Two new primary schools are also planned, the Ministry of Education has confirmed.

The Queenstown Lakes District Council is expecting to receive four new special housing area (SHA) expressions of interest in April, including a 1500-house development in Gibbston.

They have been described as a ”game-changer” by a district councillor, but public feedback on another proposal along Ladies Mile has been less than glowing.

In a report to the council about the Laurel Hills SHA proposal, staff refer to four other expected proposals: the 600-house Coneburn SHA, north of Hanley’s Farm, Glenpanel East and Glenpanel West at Ladies Mile, which proposes a minimum of 300 houses, and Avalon, a 1500-house proposal at Victoria Flats, near the end of Gibbston.

They would be in addition to Laurel Hills, which proposes 156 homes built on 9.4ha of land along Ladies Mile.

In the report, council staff have recommended councillors approve the proposal.

District councillor John MacDonald said the SHAs could be a ”game-changer”.

”We’re a long way from saying we’re going to get these off the ground, but it’s exciting to see some of it there.”

He sympathised with people concerned about inadequate infrastructure, particularly around roading.

But, he said, it was a ”catch-22” situation.

”Do we sit on our hands and do nothing, and watch our property prices increase?

”Or do we get on and some development that would hopefully force the NZ Transport Agency to rectify the problem?”

Queenstown Lakes Community Housing Trust chief executive Julie Scott said the impact of the new developments would be ”massive”.

The council’s SHA policy requires 10% of land that can be developed be given to the trust, which now has a waiting list of 585 people.

The houses that would be allocated to it from the new developments would slash that by 40%.

Meanwhile, submissions on Laurel Hills were publicly released yesterday.

Of the more than 300 submitted, just three were predominantly in favour.

Nearly all submitters against the proposal referenced increasing traffic congestion as a bone of contention, and several described the development as ”madness”.

Councillors will decide tomorrow whether to approve the proposal in principle, which is the course of action recommended by council staff.
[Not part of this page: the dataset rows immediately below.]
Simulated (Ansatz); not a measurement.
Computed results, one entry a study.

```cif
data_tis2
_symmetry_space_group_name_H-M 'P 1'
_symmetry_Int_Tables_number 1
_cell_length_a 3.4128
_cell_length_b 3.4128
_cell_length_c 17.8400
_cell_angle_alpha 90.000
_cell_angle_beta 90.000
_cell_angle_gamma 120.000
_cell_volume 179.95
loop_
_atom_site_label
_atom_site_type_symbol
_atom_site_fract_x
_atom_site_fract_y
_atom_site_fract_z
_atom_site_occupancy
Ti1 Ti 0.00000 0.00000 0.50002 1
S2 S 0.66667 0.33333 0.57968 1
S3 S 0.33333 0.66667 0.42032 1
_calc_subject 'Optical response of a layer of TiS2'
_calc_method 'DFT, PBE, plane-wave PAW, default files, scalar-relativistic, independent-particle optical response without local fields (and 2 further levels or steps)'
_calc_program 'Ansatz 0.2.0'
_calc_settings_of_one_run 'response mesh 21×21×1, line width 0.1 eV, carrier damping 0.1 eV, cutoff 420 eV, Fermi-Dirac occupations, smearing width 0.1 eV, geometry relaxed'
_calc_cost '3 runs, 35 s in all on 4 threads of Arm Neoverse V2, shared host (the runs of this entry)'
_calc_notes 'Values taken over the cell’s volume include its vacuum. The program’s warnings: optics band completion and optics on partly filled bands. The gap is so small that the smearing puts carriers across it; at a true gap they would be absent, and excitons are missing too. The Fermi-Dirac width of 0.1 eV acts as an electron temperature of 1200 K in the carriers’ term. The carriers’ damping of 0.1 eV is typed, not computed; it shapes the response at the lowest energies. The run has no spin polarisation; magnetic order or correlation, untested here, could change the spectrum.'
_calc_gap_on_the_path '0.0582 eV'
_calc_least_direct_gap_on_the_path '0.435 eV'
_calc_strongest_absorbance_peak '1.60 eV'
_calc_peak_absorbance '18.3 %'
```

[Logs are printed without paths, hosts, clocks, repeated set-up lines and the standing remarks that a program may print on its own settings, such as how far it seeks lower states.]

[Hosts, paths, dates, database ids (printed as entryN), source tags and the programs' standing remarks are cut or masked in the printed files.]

Staff make their recommendations based on planning laws, rather than public submissions.

In their report to councillors, they say it should be given the green light, but warn the council will have to balance the need for housing with easing traffic congestion.

”The district is facing a severe housing crisis in terms of rental costs and house prices being the highest in New Zealand, and the expression of interest would provide additional supply in a timely fashion.”